Unsung All-Stars: The NBA’s Best Role Players

The all-star voting season brings plenty of controversies. There are always players that appear out of place – those last seasons of Kobe; DeMarcus Cousins this year; Jeremy Lin for several seasons now; so on and so forth. But every year there are so many players that deserve an all-star spot but miss the cut because they play less exciting roles on their respective teams. Let’s dive into the best role players of the 2018-19 NBA campaign.

Note: I define role player as a player with a usage rate of 18% or lower

Starting Backcourt: Monte Morris (DEN) & Fred VanVleet (TOR)

These are by far the two best backup PGs in the NBA this season. Both are helping to power their teams to the elite of their respective conferences, and their teams will be relying on them down the stretch- both Denver and Toronto seem to struggle with keeping their guards in good health.

Although Monte barely got any playing time last season (he played in three games), he’s transitioned perfectly to today’s NBA. This season, he’s shot 43.2% from three on 2.6 shots a game, and has a 5.8 assist to turnover ratio, good for second in the league.

Fred VanVleet has been building his role player All-Star portfolio for several seasons, but on a vastly improved Raptors team this season, he’s taken another step up. He’s eighth in assist to turnover ratio (3.5), with 4.5 assists per game. Freddie V doesn’t pop off on the stat sheet, but his ability to fill in for the oft-injured Kyle Lowry and keep the team afloat speaks greatly to his skill.

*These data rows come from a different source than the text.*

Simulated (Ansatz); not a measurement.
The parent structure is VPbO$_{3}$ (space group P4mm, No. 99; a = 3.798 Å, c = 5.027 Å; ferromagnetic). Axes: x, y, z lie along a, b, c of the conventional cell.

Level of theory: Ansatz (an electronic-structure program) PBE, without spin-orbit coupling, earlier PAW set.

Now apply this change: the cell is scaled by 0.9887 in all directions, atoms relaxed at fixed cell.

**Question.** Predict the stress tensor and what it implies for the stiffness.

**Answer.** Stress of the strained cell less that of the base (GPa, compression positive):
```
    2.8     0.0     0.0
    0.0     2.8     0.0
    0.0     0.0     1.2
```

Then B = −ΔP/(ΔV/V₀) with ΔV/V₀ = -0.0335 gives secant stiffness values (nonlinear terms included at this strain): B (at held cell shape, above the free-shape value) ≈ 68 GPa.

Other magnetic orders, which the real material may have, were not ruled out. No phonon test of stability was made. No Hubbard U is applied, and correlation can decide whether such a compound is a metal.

Starting Frontcourt: Robert Covington (MIN), Jerami Grant (OKC), Pascal Siakam (TOR)

Lord Covington has to be the ultimate role player. He’s a great 3PT shooter (37.8% on 6.7 attempts per game), and is known for his lockdown defense as the Minnesota Timberwolves’ defensive rating worsens by five points per 100 possessions when he’s off the floor.

Jerami Grant has impressed this year, helping OKC to be one of the best defenses in the league. Grant adds 9.7 to the Thunder’s team rating when he’s on the floor against when he’s not, and the athleticism can’t go unnoticed.

The man can fly, which makes for good ratings (you’re welcome, NBA). And if you weren’t convinced before, his performance in that two-OT thriller against the Spurs should take care of any doubts: 25 points, 12 rebounds, and three blocks, on 10-for-20 shooting.

Enjoying career highs in points, assists, rebounds, steals, threes and percentages, Siakam’s breakout year has been crucial for the Raptor’s league-leading 33 wins, with a net addition of 15.4 to the team’s offensive rating. His 7’3” wingspan and great agility allow him to guard almost any player in the league. Not to mention he’s sneakily one of the fastest players in the league and a deadly threat on the fast break.

Backups: Danny Green (TOR), Thaddeus Young (IND), Joe Ingles (UTA), Mason Plumlee (DEN), Joe Harris (BKN)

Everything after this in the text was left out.